Well, it's legal stuff. There are no definitive answers here.

However, trademark law is intended to stop companies from using the name of 
another company misleadingly, i.e. to protect from these two situations:

A. A company naming itself very similar to another company with a better 
brand to fake out customers who might erroneously think they are dealing 
with the presumably more famous / better branded company.

B. A company doing something or selling something bad under a name that is 
equal to / similar to a competitor, to make them look bad.


A negative ad doesn't fall under trademark law because while customers may 
be getting hoodwinked, the ad does not try to fake out brand names.

Writing code where code atoms themselves are trademarked names would 
therefore be safe. Same goes for the java extension.

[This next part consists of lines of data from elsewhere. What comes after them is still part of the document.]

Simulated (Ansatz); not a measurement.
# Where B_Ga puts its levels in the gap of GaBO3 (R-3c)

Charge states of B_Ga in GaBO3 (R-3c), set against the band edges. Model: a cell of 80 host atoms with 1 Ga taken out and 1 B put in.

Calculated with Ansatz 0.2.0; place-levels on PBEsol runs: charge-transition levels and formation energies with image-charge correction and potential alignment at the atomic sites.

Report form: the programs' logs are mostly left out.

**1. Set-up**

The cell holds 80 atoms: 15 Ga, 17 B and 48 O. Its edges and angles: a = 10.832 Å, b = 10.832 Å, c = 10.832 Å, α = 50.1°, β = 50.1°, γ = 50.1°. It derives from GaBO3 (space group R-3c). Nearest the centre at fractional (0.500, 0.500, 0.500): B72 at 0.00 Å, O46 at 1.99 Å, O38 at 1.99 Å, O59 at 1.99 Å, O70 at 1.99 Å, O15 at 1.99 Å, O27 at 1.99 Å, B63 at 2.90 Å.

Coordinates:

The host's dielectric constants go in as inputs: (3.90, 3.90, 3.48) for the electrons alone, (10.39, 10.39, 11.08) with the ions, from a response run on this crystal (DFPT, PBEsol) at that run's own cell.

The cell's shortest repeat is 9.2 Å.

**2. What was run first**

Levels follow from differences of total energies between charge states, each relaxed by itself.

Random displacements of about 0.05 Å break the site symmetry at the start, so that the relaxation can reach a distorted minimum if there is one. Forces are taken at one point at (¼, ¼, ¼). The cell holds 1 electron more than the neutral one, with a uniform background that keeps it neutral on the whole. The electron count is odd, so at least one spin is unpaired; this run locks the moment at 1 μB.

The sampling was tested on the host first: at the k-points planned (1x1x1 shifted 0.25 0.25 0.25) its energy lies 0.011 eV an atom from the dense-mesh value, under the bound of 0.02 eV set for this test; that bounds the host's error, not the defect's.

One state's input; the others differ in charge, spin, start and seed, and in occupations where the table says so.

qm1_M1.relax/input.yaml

The usual applies though: I'm not a lawyer, and even if the law is clear, 
someone can sue you anyway, and in certain countries, you get royally 
screwed regardless unless you have a big war chest due to easily impressed 
judges and a legal system that doesn't punish frivolous lawsuits. (read: The 
U.S.A.). For example, a lawyer could make the case that 'java' as a brand is 
strongly associated with Oracle, and distributing source code, with all 
those .java files, thus creates the false impression that Oracle wrote it. 
This is a ridiculous argument but try to defend yourself against the entire 
Oracle legal department making it work.